More adults are returning to the classroom, and Charleston Southern University’s Bachelor of Management Arts program is making it easier for working adults to earn a college degree quickly.
Students with an associate’s degree can earn a business management degree in less than two years and take all their classes online through CSU’s Evening College.
BMA students earn 48 credit hours through BMA’s 16 online Business Cohort Courses, each worth three credit hours. BMA courses are accelerated and five weeks long, CSU’s Dean of Evening College Stan Parker said.
Students meet in a classroom for the first session then meet entirely online in a “virtual classroom” that’s “like a big chat room” for two and a half hours every Wednesday, Parker said. The virtual classroom uses discussion boards for peer-to-peer and faculty-to-student learning, he added. Students are given scenarios requiring critical thinking and take a quiz at the end of every online lecture, he said.

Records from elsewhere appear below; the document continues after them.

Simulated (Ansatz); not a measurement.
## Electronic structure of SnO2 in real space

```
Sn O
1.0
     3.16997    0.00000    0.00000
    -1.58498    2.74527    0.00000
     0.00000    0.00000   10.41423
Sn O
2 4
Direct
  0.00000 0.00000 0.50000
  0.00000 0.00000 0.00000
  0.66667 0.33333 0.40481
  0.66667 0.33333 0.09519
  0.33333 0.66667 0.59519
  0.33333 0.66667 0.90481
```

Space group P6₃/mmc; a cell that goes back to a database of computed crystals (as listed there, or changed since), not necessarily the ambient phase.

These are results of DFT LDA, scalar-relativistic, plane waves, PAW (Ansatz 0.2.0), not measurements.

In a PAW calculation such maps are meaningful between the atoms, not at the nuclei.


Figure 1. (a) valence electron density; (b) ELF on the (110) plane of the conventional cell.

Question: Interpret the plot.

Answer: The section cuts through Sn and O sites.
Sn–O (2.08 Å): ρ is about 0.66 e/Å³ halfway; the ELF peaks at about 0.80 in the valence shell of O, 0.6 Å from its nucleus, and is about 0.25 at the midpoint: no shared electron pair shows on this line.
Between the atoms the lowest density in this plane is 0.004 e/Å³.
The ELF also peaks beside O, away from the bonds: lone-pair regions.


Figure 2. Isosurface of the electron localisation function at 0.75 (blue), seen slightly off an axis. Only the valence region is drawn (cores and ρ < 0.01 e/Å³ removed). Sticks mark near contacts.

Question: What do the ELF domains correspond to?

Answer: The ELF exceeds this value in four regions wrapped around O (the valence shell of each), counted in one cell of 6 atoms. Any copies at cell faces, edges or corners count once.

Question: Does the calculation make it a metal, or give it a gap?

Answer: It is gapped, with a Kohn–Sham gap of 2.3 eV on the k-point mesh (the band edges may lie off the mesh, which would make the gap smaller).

Lectures are in book format while quizzes and chapters are online, keeping students from buying pricy college textbooks and eliminating the “fluff” in traditional textbooks, the dean said. CSU uses the popular Moodle software for lectures, assignments, discussion boards and chat rooms.
“The program developed five years ago based on characteristics of adult learning,” said Parker, who’s worked at CSU 10 years. “Adults have different needs than students.”
The BMA program employs 37 professors and currently enrolls 300 students, including one from Kansas City, Mo. and another from northern Pennsylvania. Fifty-eight BMA students graduated this past December, the dean said. “(We) are trying to help the older student to interchange or advance careers,” Parker said.
BMA students should be at least 23 years of age or older and have three years of significant, full-time work experience.
The program is more accessible than regular classes for adult students who have homes, families, jobs and other responsibilities, the dean said. Parker works closely with students and uses an early warning system if a student needs more engagement. Professors can also meet with students if needed.
According to Parker, a student in an online environment is not at a disadvantage from a face-to-face teacher-classroom environment because some students may not participate in face-to-face classroom activities while 100 percent of online students participate in the virtual classroom.
Reading and writing are more important online, and all research for BMA courses can be done online, Parker said.
The next BMA semester begins Feb. 18 and the next on April 1.  BMA students have May and December off. To graduate from CSU, a student needs 125 total credit hours, including the liberal arts core and electives. For more information, visit www.csuniv.edu.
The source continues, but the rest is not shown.